What happens if we consider functions of bounded variation that are not in $L^1$?

Question

A function $f \in L^1(\mathbb R^n)$ is said to be of bounded variation if there exists a constant $C \geq 0$ such that $$ \int_{\mathbb R^n} f(x) \operatorname{div} \phi(x) \; dx \leq C \sup_{ x \in \mathbb R^n } \lvert\phi(x)\rvert $$ for all compactly supported differentiable vector fields $\phi : \mathbb R^n \rightarrow \mathbb R^n$. The smallest such constant $C$ can be called the total variation of $f$.

I am wondering about the requirement that $f \in L^1(\mathbb R^n)$. For example, we could replace the requirement “$f \in L^1(\mathbb R^n)$” by “$f \in L^\infty(\mathbb R^n)$” and still obtain a reasonable theory.

For example, compactly support smooth functions are essentially bounded and have total variation. The total variation of constant functions is zero, and constant functions are clearly in $L^\infty$ but not $L^1$.

Hence, if consider the subspace of functions in $L^p(\mathbb R^n)$ with bounded variation (defined analogously to above), then at the very least we get non-trivial vector spaces for any $1 \leq p \leq \infty$, and there is no obvious inclusion between those spaces.

Question: Why is $L^1$ usually required? Are there exceptions to this discussed in the literature?

I am aware of the functions of local bounded variation, where the function $f$ is merely expected to be Lebesgue integrable. But that big generalization already seems like a step way too far.

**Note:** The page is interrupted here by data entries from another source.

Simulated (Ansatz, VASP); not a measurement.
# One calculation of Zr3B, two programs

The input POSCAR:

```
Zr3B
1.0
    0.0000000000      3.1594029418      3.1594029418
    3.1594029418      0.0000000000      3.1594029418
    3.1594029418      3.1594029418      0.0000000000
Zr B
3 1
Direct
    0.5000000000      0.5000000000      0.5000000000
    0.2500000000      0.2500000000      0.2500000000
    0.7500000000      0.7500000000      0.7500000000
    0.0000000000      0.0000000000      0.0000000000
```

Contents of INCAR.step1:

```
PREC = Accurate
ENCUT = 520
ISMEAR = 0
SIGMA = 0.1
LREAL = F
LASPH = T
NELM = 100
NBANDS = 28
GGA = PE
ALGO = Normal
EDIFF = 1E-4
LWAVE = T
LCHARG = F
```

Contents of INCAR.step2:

Among the possible reasons I can imagine are:

• Authors working on the subject are only interested in analysis over bounded domains, in which case $f \in L^1$ suffices.
• The (historical) application in elasticity actually prefers $L^1$.
• There are actual mathematical reasons to require $f \in L^1$ that are much less obvious than the simple musings above.

Answer 1

The main historical reason for which the requirement $f\in L^1$ enters in the definition of $BV$ is that functions of bounded variation (tout court) of several variables were introduced by Lamberto Cesari building upon previous work by Leonida Tonelli in order to solve the problem of characterization of (hyper)surfaces of finite (Lebesgue) area (see reference [1] for a complete description of their work). When measuring the surface area (i.e. the perimeter) of a bounded domain $G\in\Bbb R^n$, then $f=\chi_G$ (where $\chi_G$ is the characteristic function of the domain $G$), thus the requirements of simple absolute integrability of $f$ suit very naturally in that context.
Another, more practical reason is that, by simply dropping the requirement $f\in L^1$ while keeping the other one, you get the space of functions of locally finite variation $BV_\text{loc}$: this space is at once more general than $BV$ and $BV^p$, $p>1$ (as are called the spaces defined by requiring $f\in L^p$, $p>1$): even if it is not Banach, this space is not extremely difficult to manage, thus working in it allows more generality without the need of a really cumbersome technical machinery.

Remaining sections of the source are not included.